Overview of Spark, YARN and HDFS¶
Spark is an analytics engine and framework that is capable of running queries 100 times faster than traditional MapReduce jobs written in Hadoop. In addition to the performance boost, developers can write Spark jobs in Scala, Python and Java if they so desire. Spark can load data directly from disk, memory and other data storage technologies such as Amazon S3, Hadoop Distributed File System (HDFS), HBase, Cassandra, etc.
You can install Spark using an enterprise Hadoop distribution such as Cloudera CDH or Hortonworks HDP.
Submitting Spark Jobs¶
Spark scripts are often developed interactively and can be written as a script file or as a Jupyter notebook file.
A Spark script can be submitted to a Spark cluster using various methods:
- Running the script directly on the head node.
- Using the spark-submit script in either Standalone mode or with the YARN resource manager
- Interactively in an IPython shell or Jupyter Notebook on the cluster
To run a script on the head node, simply execute python example.py
on the cluster.
Note: that in order to launch Jupyter Notebook on the cluster, the plugin must already be installed. See the Plugins documentation for more information.

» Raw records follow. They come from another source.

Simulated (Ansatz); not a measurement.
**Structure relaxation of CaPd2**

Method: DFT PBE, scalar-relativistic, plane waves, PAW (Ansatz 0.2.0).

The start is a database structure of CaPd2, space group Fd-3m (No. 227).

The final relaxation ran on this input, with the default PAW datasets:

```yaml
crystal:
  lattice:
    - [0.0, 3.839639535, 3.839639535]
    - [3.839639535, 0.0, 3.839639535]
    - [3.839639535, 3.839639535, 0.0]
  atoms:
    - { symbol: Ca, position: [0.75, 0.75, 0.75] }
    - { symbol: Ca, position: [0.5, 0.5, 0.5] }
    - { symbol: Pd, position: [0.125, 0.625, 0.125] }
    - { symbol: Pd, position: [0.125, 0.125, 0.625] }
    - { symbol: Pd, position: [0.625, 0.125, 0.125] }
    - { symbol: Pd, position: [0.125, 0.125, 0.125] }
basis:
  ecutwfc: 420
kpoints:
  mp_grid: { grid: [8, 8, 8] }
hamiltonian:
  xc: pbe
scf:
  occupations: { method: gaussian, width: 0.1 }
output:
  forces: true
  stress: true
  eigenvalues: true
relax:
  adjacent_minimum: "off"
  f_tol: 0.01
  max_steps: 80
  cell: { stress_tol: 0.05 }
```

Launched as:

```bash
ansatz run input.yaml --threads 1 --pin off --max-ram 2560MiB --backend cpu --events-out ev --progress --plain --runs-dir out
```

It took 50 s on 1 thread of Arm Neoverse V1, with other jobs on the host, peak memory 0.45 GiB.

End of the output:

Working with Data in HDFS¶
Moving data in and around HDFS can be difficult. If you need to move data
from your local machine to HDFS, from Amazon S3 to HDFS, from Amazon S3 to
Redshift, from HDFS to Hive and so on, we recommend using
odo, which is part of the
Blaze ecosystem. Odo
efficiently migrates
data from the source to the target through a network of conversions.
If you are unfamiliar with Spark and/or SQL, we recommend using Blaze to express selections, aggregations, groupbys, etc. in a dataframe-like style. Blaze provides Python users with a familiar interface to query data that exists in different data storage systems.